MEXICO CITY — Mexico's Supreme Court struck down part of President Andrés Manuel López Obrador's 'jail, no bail' policy Thursday.
The court voted against mandatory pre-trial detention for people accused of fraud, smuggling or tax evasion. Because trials often take years in Mexico, the justices argued that being held in prison during trial was equivalent to being subjected to punishment before being convicted.
Instead, prosecutors would have to convince judges there are valid reasons not to release people on their own recognizance — for example, by arguing that they may pose a flight risk. The justices may vote next week on whether the possibility of pre-trial release may be justified for other crimes.

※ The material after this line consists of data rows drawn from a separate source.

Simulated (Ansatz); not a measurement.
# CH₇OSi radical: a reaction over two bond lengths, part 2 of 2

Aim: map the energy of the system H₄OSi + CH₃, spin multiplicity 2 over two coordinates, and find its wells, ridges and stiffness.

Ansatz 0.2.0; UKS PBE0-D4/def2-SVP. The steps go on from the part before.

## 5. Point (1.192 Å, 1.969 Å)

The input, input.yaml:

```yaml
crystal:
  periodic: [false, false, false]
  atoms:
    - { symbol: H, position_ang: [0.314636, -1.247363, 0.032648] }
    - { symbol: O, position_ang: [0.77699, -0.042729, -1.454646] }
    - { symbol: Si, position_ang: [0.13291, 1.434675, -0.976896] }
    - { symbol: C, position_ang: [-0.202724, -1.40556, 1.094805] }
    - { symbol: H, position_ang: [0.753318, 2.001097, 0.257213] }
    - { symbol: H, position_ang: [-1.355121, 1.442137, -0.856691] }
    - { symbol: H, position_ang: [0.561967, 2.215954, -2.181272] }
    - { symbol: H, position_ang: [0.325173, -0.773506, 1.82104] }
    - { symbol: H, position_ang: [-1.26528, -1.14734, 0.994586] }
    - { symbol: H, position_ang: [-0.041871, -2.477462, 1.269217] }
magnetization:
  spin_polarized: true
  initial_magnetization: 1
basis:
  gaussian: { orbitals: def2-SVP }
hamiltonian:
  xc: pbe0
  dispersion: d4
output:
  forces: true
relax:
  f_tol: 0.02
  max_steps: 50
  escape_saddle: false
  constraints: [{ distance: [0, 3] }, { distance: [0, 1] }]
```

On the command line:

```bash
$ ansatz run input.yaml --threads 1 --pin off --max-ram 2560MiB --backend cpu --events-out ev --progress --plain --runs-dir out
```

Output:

In 2019, López Obrador imposed mandatory pre-trial detention for a long list of crimes, and he views it as part of his crack-down on white collar criminals, like those accused of tax fraud. Mexico does not have cash bail, but before López Obrador changed the rules, judges could release suspects and require them to wear monitors, sign in at court or agree not to travel.
The president has long railed about corrupt judges and court rulings he doesn't like, and Thursday's supreme court vote was likely to spark more vocal attacks by the president.
Even before the ruling, López Obrador criticized the court for the widely expected Thursday vote.
"How can judges, magistrates and justices be defending white collar criminals? How can it be that money triumphs over justice?" López Obrador said before the ruling. "What tremendous shamelessness!"
The president has not been shy about accusing lower court judges of releasing drug and other suspects on procedural or technical points he clearly does not agree with. Underpaid, and often under threat, Mexican prosecutors often don't bring strong cases, or make intentional or unintentional errors.
"They free them because the prosecution case was poorly written, or for any other excuse, any other pretext," the president said, "because they have become very, very, very fixated on the fine points of the law."
López Obrador has fought the courts, often attacking their legitimacy and singling out individual judges for scorn, because courts have often blocked some of the president's key initiatives.
Observers say the courts have acted because López Obrador has often shoved through laws that openly contradict the country's Constitution or international treaties.
Previously, the president has focused most of his wrath on lower courts. On Thursday at a press briefing with López Obrador, Ricardo Mejia, Mexico's assistant secretary of public safety, said the administration would recommend bringing criminal charges against a judge who ordered the release of a suspected drug gang leader.
But much of the president's anger Thursday was directed at the Supreme Court, which is about to hear an appeal by a group that says government money and property should no longer be used to erect Christmas-season Nativity scenes, a staple in Mexico.
The appeal says that the government's participation in displaying Nativity scenes violates the constitutional separation of church and state.
The president angrily rejected that, even though the court has not ruled on the issue yet.
"That's an example. Why should they go against the traditions, the customs of the people?" López Obrador said.
López Obrador expanded the list of charges that require a suspect to be detained pending trial to 16, including some nonviolent crimes that may carry sentences of just a few months — far less than the amount of time most people spend awaiting trial.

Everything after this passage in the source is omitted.